Hyderabad: The debate over refusal of Zomato food delivery by a “non-Hindu” boy has turned into a rage with another big name in supply chain Uber Eats joining it competitor to reiterate, “Food doesn’t have a religion. It is a religion.”
Delivery persons from across the competition line tweeting in full support “@ZomatoIN, we stand by you”.
Taking the incident of refusal to accept food sent by Zomato by a Muslim boy to a Hindu customer and demonstrating pride in it the debate among food chain groups has been growing hotter.
By this evening Uber Eats has garnered praise online for supporting Zomato with over 6,000 retweets and almost 31,000 likes for the particular post.
Noticing the growing intolerance factor in the country, siasat.com spoke to a cross-section of delivery persons and their superiors.
Do customers often question about your religion?siasat.com asked the boys.
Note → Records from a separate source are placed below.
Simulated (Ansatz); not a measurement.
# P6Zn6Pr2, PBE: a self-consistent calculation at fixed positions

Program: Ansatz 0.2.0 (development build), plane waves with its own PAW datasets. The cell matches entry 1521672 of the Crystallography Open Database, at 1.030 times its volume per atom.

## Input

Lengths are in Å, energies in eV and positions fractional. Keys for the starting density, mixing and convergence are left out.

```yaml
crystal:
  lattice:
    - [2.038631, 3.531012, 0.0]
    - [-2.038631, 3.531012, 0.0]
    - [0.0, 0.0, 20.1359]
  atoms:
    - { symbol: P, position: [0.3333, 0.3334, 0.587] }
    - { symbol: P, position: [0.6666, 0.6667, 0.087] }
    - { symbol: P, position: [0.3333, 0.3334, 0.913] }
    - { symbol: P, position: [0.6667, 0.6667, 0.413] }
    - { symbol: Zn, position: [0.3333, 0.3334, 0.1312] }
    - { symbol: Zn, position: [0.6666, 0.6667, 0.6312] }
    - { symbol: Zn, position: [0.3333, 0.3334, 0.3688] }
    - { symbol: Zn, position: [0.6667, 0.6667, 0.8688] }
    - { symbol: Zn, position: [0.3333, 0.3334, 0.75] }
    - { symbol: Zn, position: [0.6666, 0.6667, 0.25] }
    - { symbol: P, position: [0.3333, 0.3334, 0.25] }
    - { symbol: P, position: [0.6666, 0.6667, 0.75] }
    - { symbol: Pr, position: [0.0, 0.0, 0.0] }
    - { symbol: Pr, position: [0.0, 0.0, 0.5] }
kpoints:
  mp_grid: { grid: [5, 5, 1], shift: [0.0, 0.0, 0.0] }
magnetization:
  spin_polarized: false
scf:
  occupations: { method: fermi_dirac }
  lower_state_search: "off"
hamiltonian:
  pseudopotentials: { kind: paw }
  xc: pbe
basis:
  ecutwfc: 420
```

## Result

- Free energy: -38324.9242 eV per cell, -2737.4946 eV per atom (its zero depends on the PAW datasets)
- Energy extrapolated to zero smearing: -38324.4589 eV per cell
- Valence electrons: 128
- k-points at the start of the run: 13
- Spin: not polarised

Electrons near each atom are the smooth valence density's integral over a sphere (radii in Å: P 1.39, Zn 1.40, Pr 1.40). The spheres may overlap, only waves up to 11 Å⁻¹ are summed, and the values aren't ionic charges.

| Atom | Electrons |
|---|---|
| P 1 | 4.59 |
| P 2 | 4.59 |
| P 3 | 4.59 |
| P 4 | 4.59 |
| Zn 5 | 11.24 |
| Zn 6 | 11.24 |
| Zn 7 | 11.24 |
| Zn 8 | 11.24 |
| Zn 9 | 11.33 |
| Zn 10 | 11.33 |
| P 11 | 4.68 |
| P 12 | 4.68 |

The common answer was “no, never.”
“Till now not even a single customer has asked me about my religion or caste. We keep delivering food 24 X 7. Most of the Muslim customers receive non-veg food by a non-Muslim delivery boy without asking religious identity of the delivery person…It is also the same with the Hindu customers. Zomato has taken the right decision. We are with Zomato,” said a delivery boy M. Prabhakar.
“No one should think the way the Jabalpur man thought. He did not accept the food from a Muslim boy. One should not bring religion into food matters. Earlier, it was caste that made people happy or cringe, now it has expanded to religion. Sad, very sad,” stated another delivery person, Gautham Kumar.
Satish Reddy who works with Swiggy had to say this: “Religion and caste name shouldn’t be raised. We are glad Hindu and Muslims are working together without any prejudice. Same should be the case with our patrons.”
According to Panda delivery boy, Mohammed Riyaz, the customers are of various kinds. “Some are nice. Some are nasty. We need to deal with them all,” he said.
Prabhakar said when faced with a tricky situation he usually calls his office for guidance.